How did 2022 end for you and your firm?
It was a good year for us overall. Some projects were finally completed and took a lot longer in construction than we thought. And we are optimistic about 2023. The primary reason for our success is the strong demand for quality multifamily and mixed-use market-rate development. That has been our firm’s bread-and-butter for the last 15 years.
Although we were predicting a good year because of our backlog of contracts, we were not expecting such a slow revitalization in parts of downtown. In the past, Seattle has been a top city for real estate prospects according to the Urban Land Institute Survey. The 2023 survey has Seattle moving down the list to number 17. Nationally, Sunbelt is considered a stronger market in terms of real estate prospects.
What will define the industry in the coming year based on market trends?
Delivering affordability in the face of rising construction costs is the number one challenge. We need to find creative ways to help owners hold down construction costs because inflation, supply chain issues, and capital costs are squeezing budgets and budgets slowing or shutting down projects – all of which makes affordability that much harder to address. As a result, we are spending a lot more time collaborating with owners, contractors and consultants to develop strategies that keep costs down by ensuring our designs perform as efficiently as possible whether it is through the layout or the systems, or the materials. It is all about a co-creative process with the entire project team. In a market like this, it is a terrific way to provide value to clients.
What opportunities do you see in the year ahead? How are you preparing?

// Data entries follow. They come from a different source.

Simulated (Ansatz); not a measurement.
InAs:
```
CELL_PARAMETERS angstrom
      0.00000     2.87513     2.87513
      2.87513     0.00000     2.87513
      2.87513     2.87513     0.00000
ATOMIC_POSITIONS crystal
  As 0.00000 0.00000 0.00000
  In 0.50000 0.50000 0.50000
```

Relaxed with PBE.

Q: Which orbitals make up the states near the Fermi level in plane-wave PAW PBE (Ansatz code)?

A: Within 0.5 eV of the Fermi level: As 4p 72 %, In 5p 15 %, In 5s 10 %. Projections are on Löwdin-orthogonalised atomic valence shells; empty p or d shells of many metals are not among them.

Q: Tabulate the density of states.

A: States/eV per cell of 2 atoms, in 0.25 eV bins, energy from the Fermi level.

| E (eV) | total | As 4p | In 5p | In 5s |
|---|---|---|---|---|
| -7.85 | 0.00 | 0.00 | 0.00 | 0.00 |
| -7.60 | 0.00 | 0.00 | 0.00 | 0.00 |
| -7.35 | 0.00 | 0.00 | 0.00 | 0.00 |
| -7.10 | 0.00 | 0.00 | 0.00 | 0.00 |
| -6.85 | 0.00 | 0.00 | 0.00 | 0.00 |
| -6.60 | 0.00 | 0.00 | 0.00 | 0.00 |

Given the need for affordability, workforce housing is the greatest opportunity. For example, one of our large projects, Solera by Devco, combined affordable units and market rate. This is a 590-unit mixed-use development we designed in the Sunset neighborhood. We also see the opportunity to explore unique and innovative projects such as the Spark in Redmond, which is net zero carbon and has an urban forest.
What will we be talking about a year from now?
In terms of news about our firm, the first thing that comes to mind is our pending move to the Pike Place Market neighborhood. The market/waterfront area is the most dynamic location in the city right now and offers wonderful amenities to our employees.
In terms of broader issues, we will still be trying to address affordability. The cost of construction – including the cost of capital – is a huge drag on affordability. Developers need to do more with tight budgets, so we will be talking about innovative ways that architects, consultants, and contractors can bring value. We will also be talking about how to get remote workers and absent shoppers back downtown. All our employees are back in the office now and it has been a good thing.